OWEN, JOHN (1808-1876),), known as ‘John Owen of Tyn-llwyn Calvinistic Methodist minister, and writer on agriculture

Name: John Owen
Pseudonym: John Owen of Tyn-llwyn
Date of birth: 1808
Date of death: 1876
Child: John Owen
Parent: Margaret Owen
Parent: William Owen
Gender: Male
Occupation: Calvinistic Methodist minister, and writer on agriculture
Area of activity: Literature and Writing; Nature and Agriculture; Religion

Born 1 August 1808 at Gwindy, Llecheiddior, Eifionydd, son of William Owen and his wife Margaret, who was a niece of Robert Jones (1745 - 1829) of Rhos-lan. He was an early and a wide reader, and as a youth wrote in Seren Gomer on behalf of Catholic Emancipation. He went to several schools, including that kept by Evan Richardson and a school at Chester where Glan Alun (Thomas Jones, 1811 - 1866) was his schoolfellow. At home, he turned in the literary circle of Eifionydd, which included such men as Dewi Wyn, Robert ap Gwilym Ddu, and Ellis Owen. He began preaching in 1836, married, and went to Bala C.M. College, but had to leave on the death of his father. He was ordained in 1842, but never undertook a pastoral charge, for he held that such an institution had no place in Methodism. In 1853 he removed from Gwindy to the large (and run-down) farm of Tyn-llwyn, Pentir, near Bangor. But his landlord was a Tory, and turned John Owen out (1869) for voting for Love Jones Parry of Madryn in the 1868 election. Failing to get a suitable farm, he took to banking at Portmadoc. He did not succeed as a banker, so he resumed farming, at Caenewydd in Llangybi. But in 1873 he was placed in the large and good farm of Penyberth on the Madryn estate. There he died, 17 May 1876; he was buried in the Tai-duon burial-ground, Pant-glas, Eifionydd.

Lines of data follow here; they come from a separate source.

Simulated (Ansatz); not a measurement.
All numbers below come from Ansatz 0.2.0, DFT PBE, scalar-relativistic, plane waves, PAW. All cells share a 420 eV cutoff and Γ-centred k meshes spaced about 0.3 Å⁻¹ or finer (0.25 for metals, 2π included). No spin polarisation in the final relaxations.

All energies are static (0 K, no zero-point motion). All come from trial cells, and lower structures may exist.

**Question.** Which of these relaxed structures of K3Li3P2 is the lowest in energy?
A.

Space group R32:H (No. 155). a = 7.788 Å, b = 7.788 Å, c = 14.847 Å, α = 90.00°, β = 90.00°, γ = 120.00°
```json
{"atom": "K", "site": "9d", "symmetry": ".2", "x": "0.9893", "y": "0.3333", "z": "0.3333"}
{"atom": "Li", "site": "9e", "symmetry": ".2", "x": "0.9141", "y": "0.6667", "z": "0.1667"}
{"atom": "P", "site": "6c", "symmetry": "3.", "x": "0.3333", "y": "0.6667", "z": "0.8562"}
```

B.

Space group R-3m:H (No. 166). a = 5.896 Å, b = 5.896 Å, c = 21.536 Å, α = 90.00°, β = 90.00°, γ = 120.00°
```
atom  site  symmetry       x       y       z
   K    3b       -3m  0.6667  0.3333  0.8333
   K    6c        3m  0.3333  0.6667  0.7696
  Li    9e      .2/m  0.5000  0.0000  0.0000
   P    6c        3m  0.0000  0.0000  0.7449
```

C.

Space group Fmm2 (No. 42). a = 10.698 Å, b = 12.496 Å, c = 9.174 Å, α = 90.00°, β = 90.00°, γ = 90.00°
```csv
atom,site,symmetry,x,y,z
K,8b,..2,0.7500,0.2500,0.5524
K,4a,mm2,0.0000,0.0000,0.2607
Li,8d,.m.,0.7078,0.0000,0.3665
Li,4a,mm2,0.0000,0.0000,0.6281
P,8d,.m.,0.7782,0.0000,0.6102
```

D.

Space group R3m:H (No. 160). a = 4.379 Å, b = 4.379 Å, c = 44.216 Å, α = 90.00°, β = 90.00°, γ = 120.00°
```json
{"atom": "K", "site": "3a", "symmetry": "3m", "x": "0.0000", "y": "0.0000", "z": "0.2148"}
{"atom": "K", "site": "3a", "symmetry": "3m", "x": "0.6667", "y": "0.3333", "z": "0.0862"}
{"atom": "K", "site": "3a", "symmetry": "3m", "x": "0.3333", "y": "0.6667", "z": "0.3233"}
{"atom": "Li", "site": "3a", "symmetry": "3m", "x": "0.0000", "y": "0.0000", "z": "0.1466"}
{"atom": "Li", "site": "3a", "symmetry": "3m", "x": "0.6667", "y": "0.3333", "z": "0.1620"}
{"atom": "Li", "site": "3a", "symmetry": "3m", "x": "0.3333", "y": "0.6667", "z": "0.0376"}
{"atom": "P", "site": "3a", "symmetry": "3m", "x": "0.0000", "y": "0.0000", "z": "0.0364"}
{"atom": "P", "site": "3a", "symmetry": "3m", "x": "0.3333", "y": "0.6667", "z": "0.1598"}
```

Owen was esteemed a good preacher, though ‘dry’ and doctrinal. But he is described as a man with too many irons in the fire. As the story of 1868-9 shows, he was a zealous Liberal of the old individualistic kind; and in his native county his name has become a symbol of the emergence of that Liberalism. But possibly his pioneer work in scientific farming is his greater claim to remembrance. He devoted himself to the improvement of the soil and to more careful stock-breeding. He enclosed and built, ‘drained scores of acres and improved scores more’ at Tyn-llwyn, all at his own cost — and had to abandon the profits to his landlord. He paid great attention to improving Welsh Black cattle, and here again, after he had left Tyn-llwyn, stock-raisers all over Wales profited more than he did by his improvements. He wrote on agriculture in the Traethodydd, and in 1860 published Detholiad, Magwraeth, a Rheolaeth y Da Byw mwyaf priodol i Dywysogaeth Cymru. He is described as a tall, long-striding man, serious and taciturn.

His only son, JOHN OWEN (1849 - 1917) was born at Gwindy in July 1849, and died at Criccieth 15 April 1917. From Garth school at Bangor and the Liverpool Institute, he went to Bala C.M. College in 1867, began preaching, and went up to Edinburgh, where he graduated. On 30 March 1875 he was inducted as pastor at Criccieth, and remained there till his death, though his pastorate was rather stormy. He, too, wrote a good deal — e.g. he co-operated with Alaw Ddu (W. T. Rees) in a biography of Ieuan Gwyllt, 1880. But he also inherited his father's interest in scientific farming, having indeed worked much on his father's farm — ‘at bottom,’ it was said of him, ‘he was a farmer.’ He went to Canada to seek openings for Welsh emigrants. From 1892 till 1896 he was on the teaching staff in agriculture at University College, Bangor, and he lectured to farmers in the North-west Wales counties.